How can we do inference for the weight file trained by DDP (2 GPUs)?

I found the below error when I did inference in the same way of weight file trained by single GPU.

“RuntimeError: Default process group has not been initialized, please make sure to call init_process_group.”

Should I still need to initialize the distributed for inference on a single GPU ?

Please advise. Thanks.

If you have a DistributedDataParallel model ddp_model, you can try to save the model parameters via sd = ddp_model.module.state_dict(). (Note the extra .module.) This saves the model parameters as if they were from a local non-DDP-version of the model. In that case, you should be able to load the model parameters via local_model.load_state_dict(sd) when running on a single CPU process / single GPU and without initializing a process group.

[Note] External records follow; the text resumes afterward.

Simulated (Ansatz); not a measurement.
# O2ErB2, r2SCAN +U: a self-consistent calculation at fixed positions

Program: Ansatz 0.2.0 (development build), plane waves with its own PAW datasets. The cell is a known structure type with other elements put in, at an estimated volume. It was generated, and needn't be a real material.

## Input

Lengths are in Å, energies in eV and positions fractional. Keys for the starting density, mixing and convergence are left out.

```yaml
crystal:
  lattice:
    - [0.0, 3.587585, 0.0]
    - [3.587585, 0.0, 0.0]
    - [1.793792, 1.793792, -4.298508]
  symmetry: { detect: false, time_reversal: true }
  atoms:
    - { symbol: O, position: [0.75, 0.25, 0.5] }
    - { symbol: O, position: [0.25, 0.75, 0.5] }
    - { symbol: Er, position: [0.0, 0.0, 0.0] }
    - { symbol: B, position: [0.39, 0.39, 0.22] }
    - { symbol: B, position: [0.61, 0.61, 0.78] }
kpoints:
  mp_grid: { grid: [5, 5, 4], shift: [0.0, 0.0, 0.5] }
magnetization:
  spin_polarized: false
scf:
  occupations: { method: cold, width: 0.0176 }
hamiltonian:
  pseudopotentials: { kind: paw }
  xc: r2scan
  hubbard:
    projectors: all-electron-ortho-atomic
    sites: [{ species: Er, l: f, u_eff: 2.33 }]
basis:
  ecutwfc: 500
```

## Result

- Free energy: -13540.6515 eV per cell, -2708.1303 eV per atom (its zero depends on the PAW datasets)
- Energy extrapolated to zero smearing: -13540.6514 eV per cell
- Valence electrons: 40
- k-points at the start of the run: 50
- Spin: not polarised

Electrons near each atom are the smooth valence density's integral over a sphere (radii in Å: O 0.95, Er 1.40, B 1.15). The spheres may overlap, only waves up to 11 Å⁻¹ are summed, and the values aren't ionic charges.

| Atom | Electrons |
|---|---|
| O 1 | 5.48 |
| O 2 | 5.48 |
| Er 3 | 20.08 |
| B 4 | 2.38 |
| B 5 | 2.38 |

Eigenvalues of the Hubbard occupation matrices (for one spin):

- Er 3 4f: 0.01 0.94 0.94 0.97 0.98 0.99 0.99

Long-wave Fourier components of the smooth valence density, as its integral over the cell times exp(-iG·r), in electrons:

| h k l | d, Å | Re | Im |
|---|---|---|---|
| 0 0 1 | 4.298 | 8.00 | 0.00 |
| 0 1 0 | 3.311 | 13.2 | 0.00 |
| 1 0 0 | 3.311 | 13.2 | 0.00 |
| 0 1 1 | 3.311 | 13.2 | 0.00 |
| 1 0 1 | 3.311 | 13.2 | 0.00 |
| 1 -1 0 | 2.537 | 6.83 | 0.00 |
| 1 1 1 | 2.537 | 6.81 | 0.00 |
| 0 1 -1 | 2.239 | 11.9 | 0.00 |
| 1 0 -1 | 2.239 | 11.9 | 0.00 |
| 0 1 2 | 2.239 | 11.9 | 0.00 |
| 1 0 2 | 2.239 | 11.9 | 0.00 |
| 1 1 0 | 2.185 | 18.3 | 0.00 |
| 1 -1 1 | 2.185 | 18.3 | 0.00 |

Hi Andrew, noted and thanks. Let me try and update you the result :slight_smile:

@agu I had revised my state_dict by using “model_ddp.module.state_dict()” and then used,‘‘weight_ddp.pth’’). When I run my There was still RuntimeError at the line of
==> “checkpoint = torch.load(checkpoint_file)”

The codes are:
dict_model = {
‘model’: model_ddp,
‘state_dict’: model_ddp.module.state_dict(),
‘optimizer’: optimizer.state_dict(),
‘epoch’: epoch+1,

checkpoint_file = ‘weight_ddp.pth’
checkpoint = torch.load(checkpoint_file) # RuntimeError: Default process group has not been initialized, please make sure to call init_process_group.
model = checkpoint[‘model’]

Avoid storing the entire model and just save the state_dict instead.
In particular, remove the 'model': model_ddp key-value pair from dict_model.

@ptrblck Noted and thanks.